Contraband Cocktails: How America Drank When It Wasn't Supposed To

Image of Contraband Cocktails: How America Drank When It Wasn't Supposed To
Release Date: 
December 15, 2015
Melville House
Reviewed by: 

Contraband Cocktails: How America Drank When It Wasn’t Supposed To by Paul Dickson is a slim volume of cocktail history and recipes. Cocktails, Dickson claims, came about during the Prohibition era as an attempt to make palatable the bathtub gins, ryes, and distilled spirits that were illegally made with sugar, bitters, and other additives.

Contraband Cocktails is a neat book as carefully crafted as some of the best cocktails are: without a word out of place and a concise history that is as much entertaining as it is educating.

Readers get a firm taste of the Roaring (drunk) 1920s as Dickson digs up the dirt on senators and congressmen who illegally imported their booze despite having voted the nation dry, as well as what was really going on despite the romanticized notions of movies and novels depicting gang wars and bootlegging.

Authors, artists, musicians, and critics during the time from Fitzgerald to Mencken were waxing eloquent about cocktails and the public was drinking it up while the most fashionable hosted cocktail parties. America was dry but really was rather wet: alcoholism was on the rise and there were plenty of deaths due to unsafe mixtures; police were on the payrolls of bootleggers and speakeasies to look the other way; and there were more places to find a drink during 1920–1933 than there had been when alcohol was legal.
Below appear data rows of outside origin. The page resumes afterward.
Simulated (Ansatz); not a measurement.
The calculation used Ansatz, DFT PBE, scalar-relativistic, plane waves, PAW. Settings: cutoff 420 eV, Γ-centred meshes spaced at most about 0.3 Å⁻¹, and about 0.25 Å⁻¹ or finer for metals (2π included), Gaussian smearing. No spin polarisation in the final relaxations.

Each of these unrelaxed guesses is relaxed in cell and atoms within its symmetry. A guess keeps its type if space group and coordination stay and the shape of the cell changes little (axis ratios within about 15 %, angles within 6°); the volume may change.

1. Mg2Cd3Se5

The last half of the book is devoted to recipes Dickson found combing through archival materials and chance finds published during the wettest era (Prohibition). It includes historical notes about the creator and his creation, as well as demarcating which drinks have been included for historical purposes but probably ought not to be drunk—or with caveats on the strength of the cocktail.

Contraband Cocktails is a fabulous work that ought to be in any hipster’s library or on the reading list of faux-speakeasy bartenders, but otherwise absolutely anyone with a fascination for the 1920s, who loves The Great Gatsby (films or book), or who are interested in the history of alcohol will definitely need to read this.